According to reports, 15 Christians in India’s Karnataka State were arrested by local police to “calm tempers” of Hindu radicals that had surrounded the church holding a New Year’s prayer service. In states were anti-forced conversion laws are on the books, Hindu radicals often use them to harass and persecute Christians leaders. In many cases, radicals falsely charge these pastors of forcefully converting Hindus to Christianity leading to arrests and lengthy court processes. Hindu nationalists have called for a nation-wide anti-forced conversion law to be passed by the government which many Christian fear would lead to even more persecution and abuse. 

1/4/2016 India (Asia News) – The Christian minority “is vulnerable and subjected to harassment and persecution by both extremist as well as authorities, who are responsible for protecting citizens. Clearly, Christians are considered second-class citizens in secular India”, says Sajan K George, president of the Global Council of Indian Christians (GCIC).

George was commenting to Asia News on the umpteenth arrest of 15 Christians for alleged forced conversions in the Indian state of Karnataka. The incident happened on the eve of the New Year in the parish of Bannur Jodukatte Puttur, in the southern district of Kannada. The police interrupted the religious function of the Believers Church (a congregation of evangelical Protestants) justifying the action as “protection” from the dozens of Hindu radicals who had surrounded the Church.

On the evening of 31 December 2015, the Protestant Church of Bannur Jodukatte organized a prayer to usher in the New Year. More than 15 people attended the celebration, mostly migrant workers from Perne, Salmara, Bannur and Badagannur (various locations of Karnataka).

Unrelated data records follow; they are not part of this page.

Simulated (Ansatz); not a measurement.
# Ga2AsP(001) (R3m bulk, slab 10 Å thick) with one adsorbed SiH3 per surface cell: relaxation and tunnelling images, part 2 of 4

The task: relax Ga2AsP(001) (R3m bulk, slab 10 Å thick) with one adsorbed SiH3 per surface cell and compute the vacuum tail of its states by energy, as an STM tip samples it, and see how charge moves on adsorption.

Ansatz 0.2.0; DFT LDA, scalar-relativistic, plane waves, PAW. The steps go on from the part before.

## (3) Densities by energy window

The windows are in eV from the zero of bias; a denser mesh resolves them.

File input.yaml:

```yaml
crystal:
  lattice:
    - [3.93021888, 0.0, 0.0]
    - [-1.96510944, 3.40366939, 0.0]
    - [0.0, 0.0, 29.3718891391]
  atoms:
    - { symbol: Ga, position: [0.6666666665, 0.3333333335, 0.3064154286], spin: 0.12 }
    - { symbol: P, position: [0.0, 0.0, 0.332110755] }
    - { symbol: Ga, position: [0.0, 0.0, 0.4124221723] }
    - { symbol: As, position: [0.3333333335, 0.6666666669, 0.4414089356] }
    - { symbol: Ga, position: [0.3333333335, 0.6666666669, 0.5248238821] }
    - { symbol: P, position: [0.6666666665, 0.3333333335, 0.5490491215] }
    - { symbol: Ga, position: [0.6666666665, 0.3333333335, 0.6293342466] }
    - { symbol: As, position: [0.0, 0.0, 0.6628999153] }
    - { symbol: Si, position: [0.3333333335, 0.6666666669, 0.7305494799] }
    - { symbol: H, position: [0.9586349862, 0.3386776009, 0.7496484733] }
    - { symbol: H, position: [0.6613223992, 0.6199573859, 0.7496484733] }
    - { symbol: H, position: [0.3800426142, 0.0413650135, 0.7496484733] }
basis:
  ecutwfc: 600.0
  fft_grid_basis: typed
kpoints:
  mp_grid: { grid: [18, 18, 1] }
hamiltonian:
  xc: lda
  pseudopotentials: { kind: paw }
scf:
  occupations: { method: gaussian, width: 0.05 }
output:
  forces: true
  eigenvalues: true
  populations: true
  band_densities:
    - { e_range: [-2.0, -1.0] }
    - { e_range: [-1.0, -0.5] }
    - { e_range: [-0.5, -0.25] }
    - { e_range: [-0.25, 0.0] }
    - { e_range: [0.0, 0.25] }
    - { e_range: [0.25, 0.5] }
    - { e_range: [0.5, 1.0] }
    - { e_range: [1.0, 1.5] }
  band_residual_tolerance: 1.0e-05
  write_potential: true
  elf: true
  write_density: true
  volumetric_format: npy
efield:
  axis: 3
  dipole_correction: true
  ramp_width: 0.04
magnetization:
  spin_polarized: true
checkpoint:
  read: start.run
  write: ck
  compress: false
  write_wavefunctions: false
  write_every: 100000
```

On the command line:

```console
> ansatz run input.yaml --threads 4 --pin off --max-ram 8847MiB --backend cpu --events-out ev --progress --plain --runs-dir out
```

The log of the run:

The function attracted the attention of members of two Hindu extremist ultranationalist groups, the Bajrang Dal and the Vishwa Hindu Parishad. The radicals tried to stop the ceremony by raiding the church, but were blocked by locked doors. Police intervened to “calm tempers” and took faithful from within the church to the nearest police station, they were released after a few hours.

The next day the religious leaders were called to testify and ensure that there has been no attempt to proselytize. Police handed them rules to be observed in the future, including the obligation to alert the authorities ahead of all prayer services and celebrations.